Resident Woodcock Appeal

We must act now to help Britain’s breeding woodcock population


Woodcock in handBy Ian Coghill
Chairman of Trustees, Game & Wildlife Conservation Trust

The generosity of GWCT members has helped to support our exciting research into migratory woodcock - discovering the speed and length of their flights, their site loyalty and much more. Sadly, the outlook for our resident breeding population is causing real concern.

Each winter, up to a million woodcock visit Britain from Russia and Scandinavia and these birds join a population of British woodcock that remain with us all year round. It is this resident breeding population that
is experiencing declines right now. In the last ten years, the British population is estimated to have declined by nearly 30% and annual monitoring suggests that this trend is continuing.

The decline in breeding range in the UK since 1970 means that the woodcock now meets the criterion for red-listing as a Bird of Conservation Concern.

I am asking for funds to undertake vital research to help us understand why these declines are happening and how we can address them.

Chris Packham has been quick to call for a moratorium on shooting woodcock. I don’t agree and neither do
Defra. The key to reversing declines is not to stop shooting, but to understand the needs of this cryptic bird during the breeding season. This will take a great deal of hard work, but with your help, we can achieve it.
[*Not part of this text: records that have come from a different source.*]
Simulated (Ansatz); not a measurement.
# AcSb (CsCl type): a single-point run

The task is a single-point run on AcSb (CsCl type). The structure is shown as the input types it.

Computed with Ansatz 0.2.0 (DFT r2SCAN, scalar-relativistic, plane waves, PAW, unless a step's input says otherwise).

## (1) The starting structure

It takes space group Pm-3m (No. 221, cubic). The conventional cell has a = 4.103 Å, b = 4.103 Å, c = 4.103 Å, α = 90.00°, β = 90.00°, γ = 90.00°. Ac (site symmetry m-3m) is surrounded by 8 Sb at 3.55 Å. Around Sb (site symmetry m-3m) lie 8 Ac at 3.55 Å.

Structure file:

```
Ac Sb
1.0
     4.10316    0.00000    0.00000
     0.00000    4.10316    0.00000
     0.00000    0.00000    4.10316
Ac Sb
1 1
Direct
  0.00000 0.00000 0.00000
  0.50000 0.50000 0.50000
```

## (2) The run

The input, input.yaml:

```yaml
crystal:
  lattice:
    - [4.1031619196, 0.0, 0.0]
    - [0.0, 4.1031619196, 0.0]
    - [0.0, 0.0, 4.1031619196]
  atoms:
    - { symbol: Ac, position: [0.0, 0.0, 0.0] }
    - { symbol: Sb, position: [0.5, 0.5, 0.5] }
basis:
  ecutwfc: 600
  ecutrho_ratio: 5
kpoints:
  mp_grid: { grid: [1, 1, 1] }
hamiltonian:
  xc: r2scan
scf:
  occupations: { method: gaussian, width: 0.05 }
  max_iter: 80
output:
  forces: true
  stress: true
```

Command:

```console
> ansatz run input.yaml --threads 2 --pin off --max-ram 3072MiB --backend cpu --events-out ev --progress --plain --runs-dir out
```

You can help to get our resident woodcock on the road to recovery

We have already made an important start. Chris Heward, the Trust’s wetland research assistant, has been using GPS tags to monitor the movements of male woodcock during the breeding season. This year, he has caught and tagged 21 birds and this state-of-the-art technology is already telling us new things about this much-loved bird.

Aerial photograph of woodcock movements

The long nights spent in cold, wet woodland, waiting to tag our breeding woodcock are made worthwhile by the thought that it can help to improve their future.

The work is already providing fascinating insights into how woodcock use woodland and shows the importance of young and establishing woodlands, clearings and rides.

We are also shedding light on the roding displays of woodcock and the lengths that male woodcock go to in order to find a mate, but this is just the beginning. The map above shows just how differently two tagged birds are using the same landscape.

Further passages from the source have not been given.